Brick tiles are ceramic tiles made to look like authentic brick. Brick tiles are easier to install and cost less than installing actual bricks, and many people use them to add an industrial, rustic appeal to the inside of their homes. They may be laid on floors, walls, counters, steps and even ceilings.
Prepare your work area. If you are tiling a wall, begin along the centre of the wall. If you follow a baseboard or the ceiling you might end up with uneven pieces that are not easy to cover up. Use the chalk line and level to make sure you’re starting point at the middle of the wall is level. If you are tiling a counter you should start at the edge and work backwards; this will make it easier to cover uneven spots later, as corners may be done with an even line of grout. For ceilings and floors, start in the direct centre of the instalment area, using your tape measure to determine the centre spot.
Follow the instructions on the tile adhesive container; directions are typically specific to each adhesive type. Any type of tile adhesive will work for this job. Using the putty knife and trowel, apply the adhesive to your starting area. Apply just enough for a few tiles. Scratch lines into the applied adhesive with the edge of the putty knife; these lines will help to hold the tiles in place.
Press the tiles into place; check often to make sure they are level with the starting point so that you can move them before they dry completely. Stagger the tiles so that they look like authentic bricklaying.
Use the trowel to smooth the adhesive between the tiles and make it look like authentic brick grout, or cement. Keep a damp rag handy to wipe away tile adhesive that gets onto the face of the brick tiles before the adhesive has a chance to dry.

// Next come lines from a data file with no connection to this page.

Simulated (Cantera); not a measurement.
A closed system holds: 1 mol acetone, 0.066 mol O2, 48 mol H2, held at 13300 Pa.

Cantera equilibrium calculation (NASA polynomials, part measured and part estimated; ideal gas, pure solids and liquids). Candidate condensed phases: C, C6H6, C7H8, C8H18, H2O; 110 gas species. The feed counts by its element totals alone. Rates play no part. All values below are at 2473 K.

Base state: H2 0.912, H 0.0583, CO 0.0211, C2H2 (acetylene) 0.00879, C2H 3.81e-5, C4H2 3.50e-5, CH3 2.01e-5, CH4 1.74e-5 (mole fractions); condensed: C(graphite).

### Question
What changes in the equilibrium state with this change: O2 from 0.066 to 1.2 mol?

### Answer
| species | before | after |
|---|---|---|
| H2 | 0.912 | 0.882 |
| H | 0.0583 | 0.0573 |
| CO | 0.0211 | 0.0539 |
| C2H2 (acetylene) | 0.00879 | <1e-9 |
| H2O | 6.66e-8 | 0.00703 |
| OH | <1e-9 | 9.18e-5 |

Continue until you reach a corner or other obstacle. At this point you will need to measure and cut the tiles to fit into the remaining area. Remember to wear gloves and safety goggles while cutting the tiles to prevent cuts and damage to your eyes. Put the cut pieces into place on the surface in the same way as the other tiles.
Uneven spots along edges can be covered up using a straight line of tile adhesive along the entire edge or covered by baseboard or other border pieces.